By Ab Velasco
Angela Beldas masturbates by candlelight.
“It’s like I’m touching my inner self,” she says, grinning.
How often she diddles depends on whether she has a guy in her life, or if she has time.
The second-year diploma in arts student doesn’t like to rush it. “You have to take time out for yourself.”
She’s not high-tech enough to use vibrators, but sometimes fantasizes about girls. “I’ve never slept with one though. I also like the outdoors, and to imagine exotic things like waterfalls.”
Masturbation is a touchy subject. Toronto police threatened to arrest Madonna if she performed the act during her Blonde Ambition Tour in the late ‘80s.
But repression was worse in the sixth through the tenth centuries. Early theologians declared masturbation to be a greater sin than sex. The Catholic Church attempted to maintain a system of repression by encouraging parents to condemn this behaviour.
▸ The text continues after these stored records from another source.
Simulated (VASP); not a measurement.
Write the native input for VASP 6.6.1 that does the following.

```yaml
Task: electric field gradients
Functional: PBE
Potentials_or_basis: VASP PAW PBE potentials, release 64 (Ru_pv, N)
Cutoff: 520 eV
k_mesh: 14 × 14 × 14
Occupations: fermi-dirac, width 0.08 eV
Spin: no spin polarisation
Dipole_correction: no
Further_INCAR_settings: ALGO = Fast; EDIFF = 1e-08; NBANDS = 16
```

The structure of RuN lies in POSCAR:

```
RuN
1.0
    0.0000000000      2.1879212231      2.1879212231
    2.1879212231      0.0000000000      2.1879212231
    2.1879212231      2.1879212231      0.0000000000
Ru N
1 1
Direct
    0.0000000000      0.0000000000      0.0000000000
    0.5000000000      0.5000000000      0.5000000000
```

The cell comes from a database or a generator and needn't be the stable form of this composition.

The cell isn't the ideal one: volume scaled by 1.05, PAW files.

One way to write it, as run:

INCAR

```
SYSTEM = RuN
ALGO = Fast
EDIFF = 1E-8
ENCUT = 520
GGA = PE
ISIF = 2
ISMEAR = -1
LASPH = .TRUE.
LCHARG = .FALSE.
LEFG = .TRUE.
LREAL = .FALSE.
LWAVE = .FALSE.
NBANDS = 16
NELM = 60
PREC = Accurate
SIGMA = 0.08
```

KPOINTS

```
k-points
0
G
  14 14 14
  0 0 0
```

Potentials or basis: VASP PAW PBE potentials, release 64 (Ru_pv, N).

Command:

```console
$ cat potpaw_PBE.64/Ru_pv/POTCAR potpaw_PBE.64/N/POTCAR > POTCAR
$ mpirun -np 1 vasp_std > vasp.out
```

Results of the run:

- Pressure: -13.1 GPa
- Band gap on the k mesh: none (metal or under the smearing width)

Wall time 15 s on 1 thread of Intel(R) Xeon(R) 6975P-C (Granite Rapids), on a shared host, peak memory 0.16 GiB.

The word masturbation did not exist in the English language until the middle of the 18th century, says Thomas S. Szasz, professor of psychiatry at the State University of New York Health Science Center. The Oxford Dictionary recorded the word in 1766. Szasz says the earliest known use of the word was a corruption of the Latin word Manustupration, or manual stupration, meaning to defile (or violate) by hand.
Today masturbation is a regular gag joke in movies such as Slums of Beverly Hills and American Pie. Some believe that swabbing the honeypot can be a liberating act for women.
“Society views it as a want and not a need, so they perceive it as wasteful,” says Carlyle Jansen, owner of Good For Her, a Toronto sex shop for women.
Jansen has a political view of masturbation.
“I think it’s a radical activity. It challenges the patriarchal mentality. For a long time, women had to hold back their sexuality.”
Jansen says that there is an assumption in society that if a woman enjoys ex and seeks pleasure, she is selfish.
“From a feminist point of view, it would be obvious that this is a way of reclaiming one’s own body,” says Ronald De Sousa, professor of philosophy at the University of Toronto.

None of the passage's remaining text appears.